Self Regulation and Codes of Practice
The requirements of data protection law are quite clear, and applying the rules and principles of data protection to your business activities is often a matter of common sense. However, for some businesses and professions, interpreting and applying data protection law is not so straightforward, and sometimes requires a fine appreciation of the ethical norms and standards, and the traditional expectations of good practice, associated with that sector. For that reason, the Data Protection Act, 1988 provides that representative trade associations should have a direct input into the establishment of data protection standards within their sector.
Section 13 of the Act provides that the Data Protection Commissioner
"shall encourage trade associations and other bodies representing categories of data controllers to prepare codes of practice to be complied with by those categories in dealing with personal data."
If the Commissioner agrees that such a code provides adequate data protection for individuals, he will formally approve it and encourage its use in the sector concerned. The Commissioner may also draw up such a code of practice on his own initiative. The standards laid down in such a code should help organisations to apply the data protection principles to the particular situations that they face in their sector.
Have Any Codes of Practice been Approved under the Data Protection Act?
The Commissioner has formally approved the following codes of practice.
- Garda Síochána (police force)
- Injuries Board
- Insurance Sector,
- Department of Education and Skills,
- Revenue Commissioners
- Vocational Education Committees
- The Probation Service
The Commissioner has also approved a Personal Data Security Breach Code of Practice.
How can my Representative Body initiate a statutory Code of Practice?
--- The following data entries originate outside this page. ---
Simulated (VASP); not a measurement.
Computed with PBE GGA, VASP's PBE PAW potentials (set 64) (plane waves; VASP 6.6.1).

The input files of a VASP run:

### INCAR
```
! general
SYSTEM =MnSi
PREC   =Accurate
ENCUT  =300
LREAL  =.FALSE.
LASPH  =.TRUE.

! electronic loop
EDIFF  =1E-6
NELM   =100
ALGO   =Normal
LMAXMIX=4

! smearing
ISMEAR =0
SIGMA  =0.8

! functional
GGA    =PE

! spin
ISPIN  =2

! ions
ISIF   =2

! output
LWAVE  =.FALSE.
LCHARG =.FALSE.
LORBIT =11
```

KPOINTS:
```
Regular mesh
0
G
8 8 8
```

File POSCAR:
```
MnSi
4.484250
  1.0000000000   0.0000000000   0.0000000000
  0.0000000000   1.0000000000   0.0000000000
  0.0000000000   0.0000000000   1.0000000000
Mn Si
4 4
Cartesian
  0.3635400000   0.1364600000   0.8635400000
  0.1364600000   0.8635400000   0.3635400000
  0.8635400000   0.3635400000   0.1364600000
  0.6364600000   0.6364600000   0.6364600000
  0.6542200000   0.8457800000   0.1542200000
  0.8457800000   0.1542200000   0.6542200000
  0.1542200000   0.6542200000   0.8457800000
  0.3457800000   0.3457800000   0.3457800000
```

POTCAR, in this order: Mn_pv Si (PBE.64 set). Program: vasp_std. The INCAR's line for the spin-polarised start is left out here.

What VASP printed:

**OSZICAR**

If your representative association would like to initiate a code of practice, to clarify how data protection rules are to be applied for your sector, then we suggest that your association contact the Data Protection Commissioner, with a view to arranging discussions to progress the matter. The Commissioner will be glad to provide you with practical advice on what should be covered in your code of practice, and on how circumstances specific to your sector might be handled.